Quantcast
Tom Hanks on filming in a tiny boat in ‘Captain Phillips’ – Metro US

Tom Hanks on filming in a tiny boat in ‘Captain Phillips’

Tom Hanks spends most of Tom Hanks spends most of “Captain Phillips” trapped in a disgusting lifeboat.
Credit: Getty Images

Tom Hanks has faced plenty of acting challenges over the course of his career, but the tiny, enclosed lifeboat used in “Captain Phillips” definitely stands out for him. “I’m not a particularly claustrophobic person, but it was a very small space,” he says. “Environmentally, it does a lot of the work for you. It’s a very uncomfortable space. It smells horrible. The air is bad. It’s hot. And you are right on top of each other. There’s a lot of places to bonk our head and crack your knee. We all did that. Everybody had all sorts of various scars.”

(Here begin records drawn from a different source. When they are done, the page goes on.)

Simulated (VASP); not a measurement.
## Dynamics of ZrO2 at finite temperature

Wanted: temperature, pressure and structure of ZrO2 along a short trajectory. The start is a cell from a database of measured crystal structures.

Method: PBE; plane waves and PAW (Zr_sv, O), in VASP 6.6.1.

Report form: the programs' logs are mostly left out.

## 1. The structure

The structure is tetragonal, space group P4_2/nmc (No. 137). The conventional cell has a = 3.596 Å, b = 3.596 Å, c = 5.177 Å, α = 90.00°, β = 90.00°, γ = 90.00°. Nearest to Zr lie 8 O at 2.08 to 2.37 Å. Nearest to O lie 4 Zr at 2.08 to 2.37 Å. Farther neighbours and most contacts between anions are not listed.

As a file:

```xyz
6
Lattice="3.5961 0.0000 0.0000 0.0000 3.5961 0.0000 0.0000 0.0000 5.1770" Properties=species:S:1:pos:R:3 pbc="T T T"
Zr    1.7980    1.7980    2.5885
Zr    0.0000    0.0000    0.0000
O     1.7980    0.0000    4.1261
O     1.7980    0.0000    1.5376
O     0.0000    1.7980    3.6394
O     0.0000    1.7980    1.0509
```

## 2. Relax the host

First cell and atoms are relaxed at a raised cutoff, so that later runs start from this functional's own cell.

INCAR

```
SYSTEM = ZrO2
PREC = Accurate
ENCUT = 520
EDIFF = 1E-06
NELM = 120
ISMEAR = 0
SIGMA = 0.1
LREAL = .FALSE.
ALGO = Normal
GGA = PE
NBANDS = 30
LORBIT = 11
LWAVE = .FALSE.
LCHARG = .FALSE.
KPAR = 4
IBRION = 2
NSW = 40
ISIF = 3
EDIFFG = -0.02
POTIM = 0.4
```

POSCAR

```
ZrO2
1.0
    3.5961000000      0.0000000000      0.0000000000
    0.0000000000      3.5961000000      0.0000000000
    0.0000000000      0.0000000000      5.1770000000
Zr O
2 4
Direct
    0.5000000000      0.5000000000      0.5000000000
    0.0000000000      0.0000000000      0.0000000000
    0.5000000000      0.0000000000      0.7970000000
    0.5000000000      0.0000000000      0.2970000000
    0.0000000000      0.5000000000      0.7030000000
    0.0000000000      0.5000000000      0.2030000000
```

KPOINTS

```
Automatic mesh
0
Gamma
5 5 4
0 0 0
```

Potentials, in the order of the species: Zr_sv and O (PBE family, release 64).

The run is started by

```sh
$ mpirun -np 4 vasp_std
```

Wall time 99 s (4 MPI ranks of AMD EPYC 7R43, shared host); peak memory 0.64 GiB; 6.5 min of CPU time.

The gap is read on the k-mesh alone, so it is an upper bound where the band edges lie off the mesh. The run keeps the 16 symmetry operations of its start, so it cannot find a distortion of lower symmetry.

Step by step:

Hanks stars in the film as the titular Capt. Phillips, whose cargo ship was famously hijacked by Somali pirates in 2009, and he insists those less-than-ideal working conditions were actually a huge help. “[Director] Paul [Greengrass] sets up an environment that is very realistic, and I can’t imagine doing it any other way,” Hanks says. “There’s ways that may have been more pleasant but for everything we needed to go through as actors, that tiny, hot, cramped place with only two little windows on it was a great advantage for us.”

The film’s crew did try their best to make the cramped environment at least a little more tolerable, but to no avail. “At one point, they built rubber seats for some of the fight scenes,” Hanks remembers, but “literally the rubber seats flapped around. So, we said, ‘Guys, we don’t think rubber seats are going to work.’ So they took those out. We had a little bit of matting on the steel deck of the floor. But, by and large, it’s a tiny space and it got pretty physical in there sometimes. We all got nicks and bruises.”

But really — and Hanks can’t stress this enough — nothing compared to the smell in the replica lifeboat. “It stank horribly. It was stuffy and small,” he says. “But the actual lifeboat smells even worse because it reeks of diesel fumes, and we had some vomit in there at some point. That’s always fun. It was really filthy by the time we got out of there.”

While Hanks has racked up plenty of heroic roles — many based on true stories — he regrets to report that very little of that heroism has rubbed off. “I’m just a guy who’s got a pretty good gig pretending to be other people,” he says. “‘Hero’ is almost like a branded term now. It’s bandied about all the time. People get labeled it left and right. In the end, heroes are ones who voluntarily walk into the unknown and try to do the right thing. It’s all relative. Everybody has variations of it. Sometimes it’s death-defying and sometimes it’s just living up to one’s responsibility.”

But then, how can Hanks get away with thinking of himself as a hero when even the guy he’s playing this time out won’t accept the label. “Richard Phillips doesn’t view himself a hero. He was a guy who sat there and waited for the heroes to show up, which is different,” Hanks says. “We all have times in our lives where we can either be a hero, a villain or a coward, and I just hope that I’m a coward as little as possible, and hopefully never a villain. On the occasions when I have to be, I would hope to be able to do the heroic thing, but I’ve never been tested in any way, shape or form — other than facing down members of the fourth estate.”